Talks progress then falter. Ideas are embraced then ditched and every time there is the faintest hint of something actually happening, it's suddenly put in the too-hard box.
It's possible that's, once again, where things are. There has been, in the last 12 months, a renewed appetite among all the major unions to find a permanent solution.
There is a now-or-never feeling and it coincides with the arrival of new executive leadership at World Rugby. Bill Beaumont was elected chairman last month, with Agustin Pichot as his deputy, with a mandate to modernise the governance and put to bed all the game's lingering issues, such as season structure.
He is equally determined to find a solution that works, but just how hard that is going to be became apparent when Rugby Football Union chief executive Ian Ritchie revealed this week how many non-negotiables there were for England.
"The Six Nations, as far as the date in the calendar is concerned, works well," Ritchie told the BBC. "As far as we're concerned, we have a great TV deal and we have stadia that are filled for every game. Why would you want to change something that works really well? So I can't see there being any significant move in that ...
"The autumn internationals work terribly well for us as well. It's early days yet, but it's going to be an interesting few months on the global calendar discussions."
His comments were viewed as evidence there is no hope for change.
But that's not quite how it is. There is probably no hope for radical change, for a total overhaul and a genuine alignment of the calendar. But there is a flicker of hope that there is a less ambitious solution.
The piece of the jigsaw that currently doesn't work for the south and could be better for the north is the June test window.
In the south, it forces Super Rugby to go on hold. It's not a problem for the north, as such. Changing the June window to a July window may not require dramatic change and could deliver big improvements.
It could be that simple. The south could play a 20-week, uninterrupted Super Rugby competition from late February to late June and then the usual test programme in July, with the Rugby Championship and November tests staying as is.
For the north, their season could kick off in late September, move into November tests, Six Nations in February to early April and club finals in June before they head south for July tests.
It's not the radical global season many had hoped for, but this proposal had widespread approval a few years ago before the French and Celts killed it off.

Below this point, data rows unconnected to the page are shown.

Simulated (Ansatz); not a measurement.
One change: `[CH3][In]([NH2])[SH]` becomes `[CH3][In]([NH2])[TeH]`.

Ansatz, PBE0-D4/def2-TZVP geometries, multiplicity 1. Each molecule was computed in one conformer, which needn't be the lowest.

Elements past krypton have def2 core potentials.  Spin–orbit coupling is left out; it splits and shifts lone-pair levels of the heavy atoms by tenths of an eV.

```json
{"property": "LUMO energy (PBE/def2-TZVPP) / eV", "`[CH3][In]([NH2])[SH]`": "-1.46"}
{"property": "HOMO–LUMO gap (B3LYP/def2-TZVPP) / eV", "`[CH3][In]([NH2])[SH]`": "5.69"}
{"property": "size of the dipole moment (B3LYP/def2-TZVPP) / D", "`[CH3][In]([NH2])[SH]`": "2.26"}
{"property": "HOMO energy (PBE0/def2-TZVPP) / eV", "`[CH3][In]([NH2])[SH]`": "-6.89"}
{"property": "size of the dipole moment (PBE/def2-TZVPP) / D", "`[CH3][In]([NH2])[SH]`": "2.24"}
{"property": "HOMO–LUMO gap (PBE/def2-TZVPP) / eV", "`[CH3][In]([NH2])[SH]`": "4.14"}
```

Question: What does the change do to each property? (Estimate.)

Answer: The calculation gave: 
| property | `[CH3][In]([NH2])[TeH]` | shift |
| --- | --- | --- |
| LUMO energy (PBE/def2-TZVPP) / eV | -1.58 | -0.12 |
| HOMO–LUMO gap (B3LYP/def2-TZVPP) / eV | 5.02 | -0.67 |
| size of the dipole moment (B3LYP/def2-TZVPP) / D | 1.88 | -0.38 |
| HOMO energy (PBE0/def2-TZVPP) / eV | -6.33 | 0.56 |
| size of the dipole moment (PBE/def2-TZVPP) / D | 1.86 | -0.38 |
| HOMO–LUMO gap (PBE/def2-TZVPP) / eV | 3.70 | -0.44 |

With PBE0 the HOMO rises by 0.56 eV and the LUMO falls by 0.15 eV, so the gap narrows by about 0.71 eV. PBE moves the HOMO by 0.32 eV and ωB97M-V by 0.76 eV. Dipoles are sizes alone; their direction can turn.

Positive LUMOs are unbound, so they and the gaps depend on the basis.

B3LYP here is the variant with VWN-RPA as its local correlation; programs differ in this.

It's not back on the table but, at the moment, nothing is and those who have experience with the way World Rugby does business don't believe there will be meaningful progress until someone has significant leverage to force the issue.
And that will come. No one can say for sure when, but everyone knows it will come as no test matches have been scheduled for June or November beyond 2019. And they won't be, either. New Zealand won't agree to play anyone outside of the Rugby Championship from 2020 until there is a resolution on season structure.
So it might be that there is no progress about a season structure this year or next but, by 2018, a few nations will be getting nervous.
Not every northern union has pockets as deep as England. There will be nervousness at the prospect of not knowing when, or indeed if, they will play the All Blacks after 2019.
When the All Blacks head north, they sell out stadiums and bring big pay days for the host unions.
However things seem, a solution may not be so far away for this vexed problem.